Note that it looks like it has been assigned to many jobs but it’s not, assigned_to it’s a map from worker ids to job ids, every worker will search in this map its id (in this case “58a57442419e3e894d8b4567”, hint: the last one) to find the real job id it has been assigned to (in this case ObjectId(“58a57d0e419e3e1d328b63ae”), it’s a performance trick to be able to bulk update all workers in one database operation.
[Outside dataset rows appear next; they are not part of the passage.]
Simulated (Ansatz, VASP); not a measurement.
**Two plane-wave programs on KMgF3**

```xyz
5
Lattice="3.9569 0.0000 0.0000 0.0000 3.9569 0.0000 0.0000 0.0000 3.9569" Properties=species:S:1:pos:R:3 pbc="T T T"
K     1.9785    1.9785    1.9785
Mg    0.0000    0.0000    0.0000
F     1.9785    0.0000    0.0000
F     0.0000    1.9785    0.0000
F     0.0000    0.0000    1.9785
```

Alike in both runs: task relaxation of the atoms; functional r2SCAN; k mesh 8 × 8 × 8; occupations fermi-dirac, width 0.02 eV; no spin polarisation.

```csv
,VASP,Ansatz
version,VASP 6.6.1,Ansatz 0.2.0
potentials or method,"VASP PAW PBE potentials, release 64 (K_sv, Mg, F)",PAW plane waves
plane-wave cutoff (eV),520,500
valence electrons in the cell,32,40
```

This is how it looks a job that it has been successfully executed

  > db.archived.last().pretty()
  {
	"_id" : ObjectId("58a57fdc419e3e1d328ba6e3"),
	"done" : true,
	"created_at" : ISODate("2017-02-16T10:33:00.295Z"),
	"locked" : false,
	"attempts" : NumberLong(1),
	"group" : "generic",
	"workable" : {
		"class" : "Recruiter\\Workable\\LazyBones",
		"parameters" : {
			"us_to_sleep" : NumberLong(200000),
			"us_of_delta" : NumberLong(100000)
		},
		"method" : "execute"
	},
	"retry_policy" : {
		"class" : "Recruiter\\RetryPolicy\\DoNotDoItAgain",
		"parameters" : [ ]
	},
	"why" : "done",
	"last_execution" : {
		"scheduled_at" : ISODate("2017-02-16T10:33:00.295Z"),
		"started_at" : ISODate("2017-02-16T10:34:22.687Z"),
		"ended_at" : ISODate("2017-02-16T10:34:22.789Z")
	}
  }

Explanation

This is much better because

  • We don’t have contention when picking jobs because there’s only one recruiter process so it doesn’t have to lock anything, when a worker it’s available it can’t suddenly become unavailable because the only one who can assign jobs is the recruiter. What can happen is that a worker can become available in the meantime but who cares, it will be considered in the next round of jobs assignment
  • Workers don’t have contention, they can freely modify their own document (in roster collection) because they are the only one who are supposed to do that, they can freely modify their own assigned job document beucase they are the only one who are supposed to do that after the assignment from the recruiter
  • Bulk updates are faster
    $roster->update(
        $where = ['_id' => ['$in' => array_values($workers)]],
        $update = ['$set' => [
            'available' => false,
            'assigned_to' => $assignments,
            'assigned_since' => T\MongoDate::now()
        ]],
        ['multiple' => true]
    );